Acquiring Match and Player Data

Credit: Esports One

On the one hand, the fact that every video game action is entirely “digitized” makes it inherently better suited to empirical analysis than traditional sports. The latter has to be digitized before it can be analyzed, and esports skips that potentially time-intensive step. However, this leads itself to two issues: there is a deluge of digital information to sift through, and for some games there are immovable barriers to entry.

“The central source of truth is always going to be from the game publisher, and the application programming interface (API) they provide,” said Matthew Gunnin, CEO of Esports One, whose products use computer vision and machine learning to generate statistics from live esports broadcasts. In the early days of the company, Gunnin relied on the API as well as manual data capture. “Now, we rely heavily on computer vision for a lot of that data, but it varies on a case-by-case basis, depending on the game and how early supported it is,” he said.

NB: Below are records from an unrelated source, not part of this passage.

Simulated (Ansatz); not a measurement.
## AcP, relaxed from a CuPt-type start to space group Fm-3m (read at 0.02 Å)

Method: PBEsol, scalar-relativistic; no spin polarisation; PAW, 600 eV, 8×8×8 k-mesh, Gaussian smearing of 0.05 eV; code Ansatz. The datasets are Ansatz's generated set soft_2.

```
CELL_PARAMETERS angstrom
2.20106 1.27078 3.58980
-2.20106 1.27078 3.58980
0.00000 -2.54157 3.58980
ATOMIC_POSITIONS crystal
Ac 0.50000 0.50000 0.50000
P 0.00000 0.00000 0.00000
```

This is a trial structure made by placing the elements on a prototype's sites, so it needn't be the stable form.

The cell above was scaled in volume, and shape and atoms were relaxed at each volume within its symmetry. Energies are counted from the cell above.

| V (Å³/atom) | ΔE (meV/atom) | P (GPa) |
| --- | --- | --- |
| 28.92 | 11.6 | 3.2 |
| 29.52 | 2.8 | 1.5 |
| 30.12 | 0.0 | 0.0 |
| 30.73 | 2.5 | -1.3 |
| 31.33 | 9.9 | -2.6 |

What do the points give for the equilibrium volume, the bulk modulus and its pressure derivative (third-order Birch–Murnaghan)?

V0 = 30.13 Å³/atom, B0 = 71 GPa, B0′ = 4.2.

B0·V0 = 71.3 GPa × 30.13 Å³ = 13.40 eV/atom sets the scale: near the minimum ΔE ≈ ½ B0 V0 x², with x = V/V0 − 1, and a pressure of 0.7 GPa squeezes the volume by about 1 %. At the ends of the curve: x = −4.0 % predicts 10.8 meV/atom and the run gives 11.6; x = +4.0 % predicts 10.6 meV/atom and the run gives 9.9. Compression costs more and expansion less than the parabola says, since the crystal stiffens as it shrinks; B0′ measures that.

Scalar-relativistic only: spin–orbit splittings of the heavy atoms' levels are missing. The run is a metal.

The richness of the data, and its preferred usage, depends both on the game itself and the competition structure around it. Dota 2, a multiplayer online battle arena (MOBA) title, has been one of the more accessible titles for data and analytics, as the publisher Valve has put up less barriers in front of open source projects. Data can be accessed on the most granular level, including advanced match data extracted from match replays. 

On the professional level, Dota 2 is played in a tournament cycle, with open circuits and several highlight events per year, as opposed to a weekly league format. This means players are less concerned with analyzing their own practice sessions, and instead there is high relative value in scouting opponents and finding patterns.

“Right now we have around 65K matches, that are historical in the sense they are past matches,” said Melvin S. Metzger, an esports developer for SAP HANA, who noted that the company can fully analyze any Dota 2 match played in a public pro setting. “We put these into context with what happens in matches that are played now, or in the future.”

When comparing an individual player’s data to that of an entire team or competition, the data usage is subjective to whatever requests are being made. “If I have one player and I want to retrieve every kill that he or she has done on a Tuesday afternoon with this champion, it will only have x number of matches,” said Gunnin.

“If I want to see that same sort of information for the League of Legends Championship Series (LCS), for example, on a certain champion, it’s having to do the same thing for one individual player, and do that across all players. But that’s a unique case, in the sense that the different schemas that you’re building can make that process easier, so it’s being able to preempt those sorts of requests before they’re made.”

As with most subsections of the esports industry, player development through data is still in its infancy. For many established tech companies, the goal, for now, is brand attachment. Whatever practical results emerge from, say, Cloud9’s partnership with Microsoft, the marketing campaign is what will resonate with the casual esports fan.

“The future of data, and how it’s going to be used from our perspective, is how we will correlate the stats we have on users to the information, data, and events that are happening on screen,” said Gunnin. “We’re now looking at all of your gameplay, recognizing how the pros play […] and start storing and tagging events in the game for you to reference while you’re in the game.”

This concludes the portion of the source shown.